On the Block: Vulcan and ZGF ready 300 Dexter, but with Amazon done growing in SLU, who will lease it?

Three years ago, in a very different market, Vulcan Real Estate paid almost $30 million for the corner property at 300 Dexter Ave. N., aka Block 57W. Back then, it seemed that Vulcan's favorite tenant, Amazon, had an unlimited appetite for space in South Lake Union.

What a difference three years can make. Since then, Amazon bullied the Seattle City Council over its enacted and swiftly rescinded head tax to alleviate homelessness. It briefly paused a Denny Triangle tower — on land it owns — and finally pulled out of its Rainier Square lease.

Renderings by ZGF [enlarge]
300 Dexter will have about 200,000 square feet of offices and 6,000 square feet of retail.

It stepped daintily and cluelessly into the inferno of New York City politics with its botched HQ2 rollout for Queens. Jeff Bezos didn't even think to call Alexandria Ocasio-Cortez. Big mistake. Unsurprisingly, in a wealthy, congested city that doesn't need any more arrogant tech bros seeking handouts (because it already has arrogant Wall Street bros getting federal bailouts), the civic response there was the opposite of ours. The headline was, essentially, New York to Amazon: Drop Dead.

And lately Amazon has been equivocally, strategically hinting that all future local growth — irrespective of Washington, D.C., and national expansion plans — could be redirected to EZ-to-build Bellevue, where Vulcan is readying two big office projects on land it owns near the light rail station. (A related side note: Downtown Bellevue Station will open in 2023; while SLU's light rail stops on the line to Ballard won't arrive until 2035. Just saying.)


Where does that leave poor little 300 Dexter? The project had its first design review in the fall of 2016, when SLU was all unicorns and rainbows. The second and likely final meeting is set for 8 p.m. Wednesday at Queen Anne Community Center, 1901 First Ave. W.

ZGF designed the 11-story building, with about 200,000 square feet of offices and 6,000 square feet of ground-floor retail. The retail is concentrated in two bays to the south, on the corner of Thomas Street, facing a public plaza. The lobby is pushed north on Dexter. The project is targeting LEED gold certification.

A terrace on the top floor will face south. There will be an inset, beltline terrace on the sixth floor. A colorful green geometric mosaic might go on the otherwise blank north facade. (It faces a small corner parking lot owned by Kilroy Real Estate; see below.)

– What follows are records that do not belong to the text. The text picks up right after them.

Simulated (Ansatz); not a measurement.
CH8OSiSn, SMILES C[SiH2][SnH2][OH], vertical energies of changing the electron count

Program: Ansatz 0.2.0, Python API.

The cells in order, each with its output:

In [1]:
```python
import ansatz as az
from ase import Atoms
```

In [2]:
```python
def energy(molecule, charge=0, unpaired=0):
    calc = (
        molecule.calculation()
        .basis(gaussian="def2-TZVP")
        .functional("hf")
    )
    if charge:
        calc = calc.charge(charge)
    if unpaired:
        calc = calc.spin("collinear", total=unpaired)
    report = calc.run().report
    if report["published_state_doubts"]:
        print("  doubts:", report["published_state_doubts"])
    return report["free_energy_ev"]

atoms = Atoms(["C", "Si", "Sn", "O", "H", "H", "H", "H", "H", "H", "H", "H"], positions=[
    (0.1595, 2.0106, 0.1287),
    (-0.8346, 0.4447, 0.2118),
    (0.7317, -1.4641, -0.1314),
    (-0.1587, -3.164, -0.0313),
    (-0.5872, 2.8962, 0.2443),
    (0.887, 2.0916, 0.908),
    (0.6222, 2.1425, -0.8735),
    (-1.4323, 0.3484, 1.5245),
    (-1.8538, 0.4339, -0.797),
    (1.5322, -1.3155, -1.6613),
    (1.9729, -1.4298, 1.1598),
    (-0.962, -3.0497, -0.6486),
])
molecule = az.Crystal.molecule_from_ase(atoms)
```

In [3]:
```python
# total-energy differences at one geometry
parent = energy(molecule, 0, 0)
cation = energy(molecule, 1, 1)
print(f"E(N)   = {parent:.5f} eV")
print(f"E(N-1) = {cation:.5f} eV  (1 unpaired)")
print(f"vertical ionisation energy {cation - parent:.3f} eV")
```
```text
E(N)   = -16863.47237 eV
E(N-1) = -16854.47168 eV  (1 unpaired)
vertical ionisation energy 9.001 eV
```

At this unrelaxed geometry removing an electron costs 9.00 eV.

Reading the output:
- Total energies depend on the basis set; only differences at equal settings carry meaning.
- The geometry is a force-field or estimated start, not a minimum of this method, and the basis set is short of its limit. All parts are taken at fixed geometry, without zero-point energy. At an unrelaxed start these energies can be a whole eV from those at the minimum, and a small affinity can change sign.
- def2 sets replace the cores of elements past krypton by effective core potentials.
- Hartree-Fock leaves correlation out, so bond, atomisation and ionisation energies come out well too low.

Retail is concentrated in two bays to the south, on the corner of Thomas Street, facing a public plaza.

Vulcan previously told the DJC that 300 Dexter could possibly be built on a speculative basis for one or more tenants, in what would be a departure from past single-tenant, pre-leased practices. However, the project hasn't yet applied for a construction permit. (Its land use permit application was filed last month.) Though not quite the pitiful orphan tugging at your coattail, the building needs a little love, and luck, in this new climate.

Also, Vulcan has bigger fish to fry. It's busy with its Lakefront Blocks in SLU, which are fully leased to Google, and expected to open by year's end. It's also planning another Google-leased office tower at 520 Westlake Ave. N. (aka the Guitar Center block). And it has about 1.8 million square feet of offices planned in Bellevue, where Amazon leasing rumors continue to swirl. (Vulcan's apartment projects we'll ignore for today.)

That makes 300 Dexter the smallest child in the class photo. And that class also includes three other Vulcan pupils in SLU: 111 Westlake Ave. N., 901 Harrison St. and Block 37S (aka 971 Valley St.), all in varying stages of permitting and planning.

Given that the tech industry ratio of square feet per employee is shrinking ever further (150 square feet is the parsimonious new standard), about 1,300 office workers will eventually occupy 300 Dexter. By comparison, Rainier Square could house around 3,500 people (excluding the apartments and hotel).

To serve 300 Dexter's future occupants, four levels of underground parking with 206 stalls will be accessed from the alley to the east. Only 76 bike stalls are indicated, with the bike room entrance facing the southbound bike lane on Dexter. That may reflect 2016 state-of-the-market thinking, too. Today, what sane person drives in SLU? Walking is faster.



Vulcan's site is directly west of its recently completed Arbor Blocks, which are fully leased to Facebook; and east across Dexter from Kilroy's 333 Dexter, which is scheduled for completion late this year with no announced tenant(s) for its 645,000 square feet.

If Amazon's expansion boom is over in SLU (though the company will remain a massive presence), Facebook and Google are invading. Or, to think of it differently, they're fleeing the Bay Area's higher prices — both commercial and, for employees, residential.

For that reason, though Broderick doesn't even mention 300 Dexter in its recent first quarter report (which puts the SLU vacancy rate at 1.7 percent for Class A space, tightest in the city), it will inevitably fill up when Vulcan chooses to make it a priority. The only question is when. (Remember those other children in the class photo.)

Broderick says that there's now about 5.3 million square feet of Class A space available in SLU, plus around 5 million square feet in less premium categories. Broderick also notes that Apple and Oracle are actively shopping our market. But they and others will also be looking at 333 Dexter, Dexter Yard, 2+U and Bellevue.

For sheer proximity's sake, Facebook would be the ideal tenant for 300 Dexter (aka Arbor Blocks 3?), as Vulcan well knows. And it can afford to wait.

The 300 Dexter team includes Lease Crutcher Lewis, general contractor; Hewitt, landscape architect; CPL, civil and structural engineer; Glumac, mechanical and plumbing engineer; and Stantec, electrical engineer.